With reference to FIG. 4, a flow diagram of a procedure 400 to
generate an index of word combinations from data referenced by the
search results is shown. In some implementations, the data is
references through HTML links or other types of links (i.e., links
to the set of files corresponding to the search results). Thus,
initially, the data of the referenced files/data sources may need
to be converted to a format suitable to generate the word
combination index, e.g., a text format. Such data conversion of the
data maintained by the references files/data sources may be
performed, for example, using Microsoft.TM. iFilter technology, or
some other application configured to perform formatting
conversions. With the data of the files/data sources accessed
(and/or converted to a suitable format), paragraphs and sentences
within each of the data sources (e.g., documents) referenced by the
search results are identified 410. Identifying such paragraphs and
sentences (e.g., to identify the boundaries of sentences and
paragraphs) may be based on analyzing the documents' text with
respect to a set of predefined heuristics, which specify what
context determines the boundary of a sentence or a paragraph.
[0058] Having identified paragraphs and sentences within the
referenced data sources (e.g., documents), word combinations
appearing within the paragraphs/sentences are identified 420. In
some embodiments, the length of word combinations considered may be
limited by some pre-determined maximum combination length (e.g., 5
words, 10 words, etc.).
[0059] In some embodiments, the identification of word combinations
may include, for example, applying a sliding window approach, where
the window size may vary from one word to the pre-determined
maximum combination length, e.g. five words. For example, for a
sentence such as "car manufacture is an important part of US
Economy", the sliding window may extract the word combinations:
[0060] "car manufacture is an important"; [0061] "car manufacture
is an"; [0062] "car manufacture is"; "car manufacture"; [0063]
"car"; [0064] "manufacture is an important part"; [0065]
"manufacture is an important"; [0066] "manufacture is an"; [0067]
"part of US Economy"; [0068] "of US Economy"; [0069] "US Economy";
and/or [0070] "Economy."
[0071] Subsequently, a determination is made as which word
combinations are to be added to the index and which word
combinations are to be discarded.
[0072] Thus, after word combinations appearing in paragraphs and
sentences of the referenced data sources have been identified, a
metric, such as a weight, is computed 430 for each combination to
enable identifying contextually important, or relevant, word
combinations and/or eliminate word combinations that, based on the
computed metric/weight, are deemed to be not important/relevant or
are determined to be phrases which do not represent concepts, e.g.
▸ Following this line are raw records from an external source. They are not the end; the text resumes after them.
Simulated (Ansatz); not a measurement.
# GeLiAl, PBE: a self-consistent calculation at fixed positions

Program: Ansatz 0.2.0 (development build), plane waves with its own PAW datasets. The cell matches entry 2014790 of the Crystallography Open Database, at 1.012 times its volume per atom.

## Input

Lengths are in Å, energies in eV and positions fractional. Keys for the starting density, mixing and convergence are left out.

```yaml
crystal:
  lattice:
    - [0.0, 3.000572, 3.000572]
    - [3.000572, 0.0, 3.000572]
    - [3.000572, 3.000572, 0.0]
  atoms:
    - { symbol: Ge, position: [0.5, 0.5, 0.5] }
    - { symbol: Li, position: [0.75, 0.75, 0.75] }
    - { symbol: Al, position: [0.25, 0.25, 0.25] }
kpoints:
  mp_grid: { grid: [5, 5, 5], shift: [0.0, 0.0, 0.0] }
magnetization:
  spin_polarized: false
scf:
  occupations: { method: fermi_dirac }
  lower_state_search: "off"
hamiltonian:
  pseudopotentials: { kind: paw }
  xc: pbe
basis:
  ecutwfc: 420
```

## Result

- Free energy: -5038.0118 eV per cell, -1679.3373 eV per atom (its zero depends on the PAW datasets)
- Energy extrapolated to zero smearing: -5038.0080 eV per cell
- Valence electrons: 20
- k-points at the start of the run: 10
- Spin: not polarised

both "car" and "car manufacture" will receive a sufficiently high
weight to be included, whereas "car manufacture is" will receive a
weight of zero and will be eliminated.
[0073] In some implementations, computing weights for word
combinations may be based, for example, an occurrence of the word
combinations (the same combination or similar combinations) in
various public data repositories whose content is representative of
relevance of word combinations identified at 420. In some
implementations, the weights computed for the identified word
combinations may be based on data content of a data repository such
as, for example, Wikipedia.TM. and/or statistics determined for the
content of such data repository. For example, weights for the word
combinations identified through operation of the procedure 400 may
be computed by determining the number of Wikipedia articles in
which a particular word combination appears as an anchor text
(i.e., text presented as a clickable hyperlink, and/or, in some
embodiments, text occurring in prominent parts of the document,
such as in headings, the abstract, etc.), and dividing that
determined number of anchor text occurrences with the number of
other occurrences of the word combination in the article (i.e., in
plain text). Generally, word combinations appearing as anchor text
are considered to be valid phrases representing concepts and are
thus accorded a significant weight.
[0074] In some embodiments, statistics for various word
combinations appearing in the data repository used to compute
weights may have been pre-computed. For example, Wikipedia.TM. can
be used to compute word combination statistics for a large number
of entries (i.e., the content of a public repository such as
Wikipedia.TM. may be used to determine/extract required
statistics). Thus, in some embodiments, the pre-compiled dictionary
for the data repository of choice may first be searched to
determine if a particular word combinations identified in 420 is
stored in the dictionary, and if so, the weight statistics for that
particular word combination is either retrieved, or derived from
information maintained for that word combination in the dictionary.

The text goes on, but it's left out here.